Thursday, April 7, 2011

Where do I fit in

I am having an issue.

The issue is not something huge- or life altering- just an issue. I cannot figure out my niche at work.
When I worked in New York, my role was easy: The bright eyed kid right out of college who just moved into the big city. I asked a lot of questions and experienced everything for the first time.
But now- My role is evolving in the work place and finding where I fit in and what personality role I need to take is kind of difficult. My personality has always been loud- I ask a lot of questions, I always want to know why something is and I tend to be very personable. When I was an intern, that role was easy to play- Everyone saw me as the kid in the office- and that was that. It was ok for me to be a little on the unprofessional side, because I was the intern. What I noticed as an intern though- my superiors responded to that, in my eyes, they saw someone ready to learn, someone who would listen to what they had to say and possibly, their words would make a difference in my life.

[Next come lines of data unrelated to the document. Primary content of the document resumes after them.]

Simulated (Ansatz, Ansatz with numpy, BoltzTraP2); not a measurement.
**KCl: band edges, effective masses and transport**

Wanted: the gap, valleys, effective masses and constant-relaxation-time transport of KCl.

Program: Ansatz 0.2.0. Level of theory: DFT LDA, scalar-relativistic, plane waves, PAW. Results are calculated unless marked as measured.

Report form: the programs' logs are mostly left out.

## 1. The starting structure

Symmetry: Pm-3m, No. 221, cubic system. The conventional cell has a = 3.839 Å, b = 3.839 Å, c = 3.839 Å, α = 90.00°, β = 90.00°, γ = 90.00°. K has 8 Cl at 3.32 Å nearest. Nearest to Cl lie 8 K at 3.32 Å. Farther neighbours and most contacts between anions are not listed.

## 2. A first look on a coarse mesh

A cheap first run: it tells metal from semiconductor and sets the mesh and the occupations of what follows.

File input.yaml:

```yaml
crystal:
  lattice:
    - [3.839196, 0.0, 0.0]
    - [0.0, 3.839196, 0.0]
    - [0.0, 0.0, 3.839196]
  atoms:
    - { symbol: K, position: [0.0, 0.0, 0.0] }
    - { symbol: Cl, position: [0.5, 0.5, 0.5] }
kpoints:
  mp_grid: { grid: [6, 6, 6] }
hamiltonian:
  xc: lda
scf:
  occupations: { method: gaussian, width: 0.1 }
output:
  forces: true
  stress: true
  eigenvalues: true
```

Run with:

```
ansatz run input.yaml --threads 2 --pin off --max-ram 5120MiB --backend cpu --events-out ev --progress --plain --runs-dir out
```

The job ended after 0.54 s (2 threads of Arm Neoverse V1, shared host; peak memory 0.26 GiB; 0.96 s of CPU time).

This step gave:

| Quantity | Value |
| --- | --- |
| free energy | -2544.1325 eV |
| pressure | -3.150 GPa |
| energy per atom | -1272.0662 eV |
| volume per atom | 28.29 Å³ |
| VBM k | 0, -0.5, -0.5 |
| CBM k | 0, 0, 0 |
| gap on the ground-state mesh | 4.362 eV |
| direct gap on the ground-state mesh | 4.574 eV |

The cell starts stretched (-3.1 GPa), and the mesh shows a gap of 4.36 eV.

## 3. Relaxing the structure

But now-I feel like I am lost a little in limbo. My e-mails (in my mind) are a little awkward- just not the way I typically communicate to people. I know that I need to be more professional, but the issue I am having is where can I draw the line between 'professional' and 'me'?
When is it ok to relate to others with my own spunk? Yes, I want to be taken seriously- and gain the respect of my peers and superiors, but how can I show them who I am if I am awkward communicating with them?

This is one problem that they did not teach us how to solve in college: how to hold one's identity when moving through the working world. I do not want to lose my spunk- my 'brandi-ness', but HOW do I actually do that?

Lesson learning right now:
How to evolve my self- not change (just because I do not believe people can actually change... they can evolve- but you are who you are)- into the working person- How to relate to others in the work place. If only they taught this in college....

Its funny, I can be friends with almost everyone- because for the most part, I like everyone i meet- but how can I work with them too?